Woman rises to top post at Elks Lodge
Kate Kubernach, exalted ruler of Boulder City’s Elks Lodge, poses in front of a map marked with pins that show various Elks lodges around the country.
Friday, Aug. 22, 2008 | midnight
Beyond the News
For more information about the Elks, call the lodge at 293-2457.
Following 63 framed portraits chronologically lining the walls of the bar at the Elks Lodge will soon come a radically different 64th.
The local Benevolent and Protective Order of Elks made chapter history this April by electing its first woman as Exalted Ruler.
When Kate Kubernach’s picture takes its place beside Exalted Rulers before her, however, she won’t just represent the fairer sex, but another good leader, one dedicated to volunteerism and brotherly love, she said.
“I’m here for a reason,” she said from the Nevada Highway lodge Aug. 14. “I’m an Elk.”
The Elks is a charitable fraternity of nearly 1 million across the United States. Nationally, the private club admitted women in the mid-1990s.
Since 1945 in Boulder City, men have served one-year terms as the lodge’s leaders, and the first local woman joined about 2000, past Exalted Ruler Bob Morwick said.
Kubernach, who joined in 2003, said integration in Boulder City was slow, but now it’s “not that big of a deal.”
“It was a hard-fought battle, but it was time,” she said.
Still, a woman couldn’t “just walk in and become Exalted Ruler,” she said, although a few men have been able to skip lower offices and shoot straight to the top position.
Kubernach, who retired from 21 years in the Air Force in 1994, for five years made her way through offices before her appointment.
Less than half a year after she joined, she was asked to be Inner Guard, the member who allows entrance into secret Elks meetings. She continued up the chain until she ran, uncontested, for Exalted Ruler earlier this year.
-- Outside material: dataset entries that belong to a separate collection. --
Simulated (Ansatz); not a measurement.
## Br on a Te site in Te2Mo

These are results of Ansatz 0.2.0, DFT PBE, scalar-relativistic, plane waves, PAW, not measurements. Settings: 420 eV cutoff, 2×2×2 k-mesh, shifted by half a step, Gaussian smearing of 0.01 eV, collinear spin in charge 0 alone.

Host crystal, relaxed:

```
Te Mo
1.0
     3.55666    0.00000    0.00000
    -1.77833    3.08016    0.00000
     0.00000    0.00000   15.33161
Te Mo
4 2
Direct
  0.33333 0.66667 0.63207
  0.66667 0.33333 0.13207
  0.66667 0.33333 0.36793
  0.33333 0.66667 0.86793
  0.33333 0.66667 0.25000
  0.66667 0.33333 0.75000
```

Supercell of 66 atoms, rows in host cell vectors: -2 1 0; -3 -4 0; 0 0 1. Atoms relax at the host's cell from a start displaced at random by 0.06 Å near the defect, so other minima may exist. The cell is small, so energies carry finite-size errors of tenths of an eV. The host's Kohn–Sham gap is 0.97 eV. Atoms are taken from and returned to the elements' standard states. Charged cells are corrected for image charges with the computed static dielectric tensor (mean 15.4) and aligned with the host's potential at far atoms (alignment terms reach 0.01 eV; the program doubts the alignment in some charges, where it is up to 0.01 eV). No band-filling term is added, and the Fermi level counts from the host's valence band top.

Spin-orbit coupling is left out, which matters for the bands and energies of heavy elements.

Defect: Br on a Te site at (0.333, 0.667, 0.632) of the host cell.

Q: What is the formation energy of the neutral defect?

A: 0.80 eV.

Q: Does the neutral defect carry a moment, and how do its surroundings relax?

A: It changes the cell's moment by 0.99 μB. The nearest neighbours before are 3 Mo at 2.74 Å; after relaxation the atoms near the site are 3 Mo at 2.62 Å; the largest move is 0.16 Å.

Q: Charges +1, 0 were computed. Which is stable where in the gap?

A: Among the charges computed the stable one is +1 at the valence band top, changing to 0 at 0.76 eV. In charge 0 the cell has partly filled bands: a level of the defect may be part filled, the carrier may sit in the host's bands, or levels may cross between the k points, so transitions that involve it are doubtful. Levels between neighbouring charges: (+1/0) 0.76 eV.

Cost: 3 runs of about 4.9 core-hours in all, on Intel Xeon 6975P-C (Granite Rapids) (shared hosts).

Kubernach has never left any of the hard work to her male counterparts, she said.
“I never let a guy do anything I couldn’t do,” she said of her career painting airplanes. “If it took two people to lift something, I was one of them. If it took one, I was the one. I could match ’em stroke for stroke and most of the time beat ’em.”
Her responsibilities as the veritable chief executive officer of Elks include overseeing the budget, leading the committees, working with officers, trustees and board members and, not at all least important, serving every Taco Thursday.
At the weekly dinner, Morwick, a past state president of Elks and Kubernach’s mentor, said members were reluctant to accept female members eight years ago. The club lost two Elks over it, though one returned.
“Some of us old-timers resented the fact that here we had a fraternity of men, and women were coming in,” he said. “But it’s been a boon to us.”
When it comes to charity, women Elks have worked more than most of the men have, he said.
“We’re very proud of Kate,” Morwick said. “She’s done a tremendous job, and I really appreciate her dedication.”
Walter Graham, another past Exalted Ruler and state president, said he’d never taken issue with Kubernach or any other female member.
“I was glad to see women in here,” he said. “In my opinion, they helped keep us going. More power to ‘em.”
He noted that in the first month of Kubernach’s reign, the chapter won first place in its division at a statewide Elks ritual competition.
Somebody asked Kubernach recently what legacy she hopes leave when her successor — man or woman — takes over in April 2009.
“I don’t need a legacy,” she said. “What I hope to do is to leave the lodge in as good of shape or better than when I got it. I hope membership increases. I want people to be wanting to come to the lodge as a place to relax and have a good time, and for the charitable work. I don’t want to let anything fall down and not have it done. I want to know that I was fiscally smart.”